Just like Christian theology recognizes in Christ using death to conquer death, so too does he use our fallen human mechanism to build community to conquer the mechanism itself and redeem our desires. However, it took God’s revelation of the innocence of the victim to upend the mechanism itself. Christ became the scapegoat in order to become the model. Our desires should be determined by him. We want what Jesus wanted, which was to become a sacrifice of love.
During Holy Week, we see the cycle played out in its purified form. Not only do we have the juxtaposition of Bar-abbas, which directly translates to “son of the father,” and Jesus, the true Son of the Father, but we also have direct scapegoat language used by Caiaphas, who said “consider that it is better for you that one man should die instead of the people, so that the whole nation may not perish” (John 11:50). This is what every practitioner of the scapegoat mechanism has said or implied since, according to Girard, the beginning of human civilization.
We are all tempted to use the scapegoat mechanism. But because we are all “in Christ” (Ephesians 1:12) and members of “his body, the Church” (Ephesians 1:23), we must put ourselves in that same courageous place for the sake of others. This cruciformity of Christ’s Body, the Church, is the only thing that will break the cycle of blame in communities and bring the world closer to Christ.

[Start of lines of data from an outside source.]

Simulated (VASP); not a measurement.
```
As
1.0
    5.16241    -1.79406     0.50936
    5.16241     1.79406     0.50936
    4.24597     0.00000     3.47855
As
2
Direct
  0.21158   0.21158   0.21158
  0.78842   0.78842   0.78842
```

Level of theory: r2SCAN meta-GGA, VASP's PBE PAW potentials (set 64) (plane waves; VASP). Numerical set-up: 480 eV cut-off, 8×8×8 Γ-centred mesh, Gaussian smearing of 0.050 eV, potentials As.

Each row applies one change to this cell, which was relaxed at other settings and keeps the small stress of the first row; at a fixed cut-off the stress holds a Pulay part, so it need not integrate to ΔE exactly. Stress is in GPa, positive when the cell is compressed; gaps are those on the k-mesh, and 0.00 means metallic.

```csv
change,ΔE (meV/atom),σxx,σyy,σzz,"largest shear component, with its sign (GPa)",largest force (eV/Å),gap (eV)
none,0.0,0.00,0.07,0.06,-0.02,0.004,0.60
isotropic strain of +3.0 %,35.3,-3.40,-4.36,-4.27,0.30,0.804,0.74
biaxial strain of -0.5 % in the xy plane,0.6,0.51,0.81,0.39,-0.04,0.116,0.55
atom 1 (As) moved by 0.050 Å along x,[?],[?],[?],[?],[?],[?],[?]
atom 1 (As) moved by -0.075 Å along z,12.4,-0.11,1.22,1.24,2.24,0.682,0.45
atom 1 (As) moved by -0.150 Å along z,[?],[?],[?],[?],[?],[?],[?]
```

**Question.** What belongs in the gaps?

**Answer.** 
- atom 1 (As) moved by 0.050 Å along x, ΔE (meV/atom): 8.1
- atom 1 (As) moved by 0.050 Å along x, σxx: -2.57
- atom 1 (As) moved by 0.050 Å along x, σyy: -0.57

Not only is there evidence of God’s vindication of Jesus by his Resurrection, but because of his willingness to take on the scapegoat’s burden his Resurrection shows that the mechanism is powerless to God’s will. God’s will, in raising Jesus from the dead, superseded the very human reality of the scapegoat. Just as we first participate in Christ’s Mystical Body in his crucifixion, we too will participate in this same vindication in the general resurrection. This will complete the breaking of the scapegoat cycle as humanity will no longer need, or even desire, scapegoats for the survival of the community. Their community, their comm-union, will now be found in Christ.
Christianity is not a program to build our stoic muscles, but a recognition of our need to break free from the cycle of sin and the means to do so by for conformity to Christ, especially His Cross. This conformity must include our desires. Uniting ourselves to Christ means uniting ourselves to the Cross. It means becoming the scapegoat in order to show the injustice of scapegoating. This might mean losing- a lot. This might even mean losing something truly important to us, but with Philippians 3:8, even in this loss, it so we may gain Christ.